0

I'm trying to microbenchmark the following C++ code, compiled with the -O3 g++ compiler option for maximum performance:

long long x = 0;
int iterations = 1000000;
int load = 1000;

for(int i = 0; i < iterations; i++) {
 
    long start = get_nano_ts(&ts);
 
    for(int j = 0; j < load; j++) {
        long p = (i % 8) * (i % 16);
        if (i % 2 == 0) {
            x += p;
        } else {
            x -= p;
        }
        asm(""); // so that the loop is not removed by -O3
    }
     
    long end = get_nano_ts(&ts);

    int res = end - start - nanoTimeCost;
     
    if (res <= 0) res = 1;
     
    // (...) removed for clarity
}

cout << "Value computed: " << x << endl;

As you can see I'm using the asm("") instruction to prevent the compiler from turning my loop calculation into something else. How do I know it is turning my loop calculation into something else? That's because without the asm("") line, the value is calculated immediately and the program exits immediately, no matter how large I make the load variable.

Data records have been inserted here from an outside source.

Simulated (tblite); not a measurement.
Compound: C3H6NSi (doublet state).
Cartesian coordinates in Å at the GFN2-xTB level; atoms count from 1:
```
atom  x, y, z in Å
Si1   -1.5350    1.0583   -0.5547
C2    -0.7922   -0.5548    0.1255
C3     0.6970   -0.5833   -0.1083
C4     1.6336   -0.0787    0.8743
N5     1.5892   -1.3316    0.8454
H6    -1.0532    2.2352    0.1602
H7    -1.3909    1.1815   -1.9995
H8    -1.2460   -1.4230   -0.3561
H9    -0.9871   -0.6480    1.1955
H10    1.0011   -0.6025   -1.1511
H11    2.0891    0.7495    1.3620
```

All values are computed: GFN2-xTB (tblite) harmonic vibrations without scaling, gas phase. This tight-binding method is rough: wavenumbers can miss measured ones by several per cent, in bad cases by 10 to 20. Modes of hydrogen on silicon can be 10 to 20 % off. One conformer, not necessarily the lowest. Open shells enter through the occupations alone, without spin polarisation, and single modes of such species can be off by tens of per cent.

So my question is: How can I use the -O3 compiler option and still prevent it from turning my loop into something else?

From this SO question, I got that I have to use asm("") for that. But then my question becomes: Wouldn't asm("") mess with my timing (add overhead) and/or prevent the compiler from doing other valid/good optimizations like inlining?

Another solution for me would be to come up with a for/loop code that cannot be translated to a straight mathematical formula by the compiler, in other words, some kind of mathematical computation that really requires a loop to be executed. Any suggestions?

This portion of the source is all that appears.